Even so, this seems a difficult idea for some people to grasp. It has sparked a flurry of writing. There have been attempts to explain away the finds as the results of poor recording, or perhaps a different narrative. I suppose there will always be those who find the equalities of a diverse society hard to accept. For me they are a wakeup call. A reminder that we cannot, should not, ever, allow our preconceptions to colour our ideas of the world of the past.

How much other diversity has been missed by the ways in which we use grave goods to interpret the sex of the deceased. Skeletons are rare finds: all too often we rely on other evidence, but perhaps we should stop this practice. I wonder just how many women have been missed in the past. Our society treats women in very specific ways and we still have, as it turns out, very specific ideas of appropriate behaviours for girls and boys. But we have no idea whether specific gendered roles operated in the past, and if they did, we have no idea what they were.

It is the same with so many things, even other elements of archaeology. Bias is a dangerous thing. For example, we have assumed for too long that Scottish history starts post Ice Age with the arrival of Early Holocene hunter-gatherers. Finds of possible earlier artefacts were swept under the carpet because we knew, didn’t we, that they should not be there. We sought alternative explanations for the material evidence. Only now are we beginning to recognise the patterning which these artefacts represent and to develop an interpretation of early Scotland which, while still ‘under construction’, and perhaps a touch more difficult than our understanding of more recent, long researched periods, might, hopefully, approach possible reality.

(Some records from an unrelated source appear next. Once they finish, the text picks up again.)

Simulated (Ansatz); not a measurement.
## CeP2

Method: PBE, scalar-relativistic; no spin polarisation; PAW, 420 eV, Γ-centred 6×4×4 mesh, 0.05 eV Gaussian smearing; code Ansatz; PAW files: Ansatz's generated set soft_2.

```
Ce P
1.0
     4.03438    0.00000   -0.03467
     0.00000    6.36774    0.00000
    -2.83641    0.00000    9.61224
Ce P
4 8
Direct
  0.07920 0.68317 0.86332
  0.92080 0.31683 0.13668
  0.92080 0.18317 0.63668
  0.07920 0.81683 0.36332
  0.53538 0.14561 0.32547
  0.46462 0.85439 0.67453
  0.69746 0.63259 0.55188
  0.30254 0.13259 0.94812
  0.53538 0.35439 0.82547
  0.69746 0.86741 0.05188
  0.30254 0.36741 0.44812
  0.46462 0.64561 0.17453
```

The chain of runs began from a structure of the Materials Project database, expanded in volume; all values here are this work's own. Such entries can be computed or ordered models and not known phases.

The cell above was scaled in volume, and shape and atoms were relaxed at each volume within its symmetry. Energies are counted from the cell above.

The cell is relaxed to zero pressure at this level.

We need to stop letting our preconceptions blind us to the more interesting aspects of life in the past. Of course, the cynical among you might, rightly, note that in accepting the fact that Bj581 is female we are merely bowing to the predominant biases of our own day – a time in which the role of women in society is still a matter of debate. But in acknowledging this, I hope we can rise above it.

Bj581 has sparked a lively debate in the papers and elsewhere: she is still a powerful woman. It is a bit depressing that we have needed her to remind us of our responsibilities to those who went before. But hopefully we have finally come to learn the lesson. I like to think that she might have been pleased.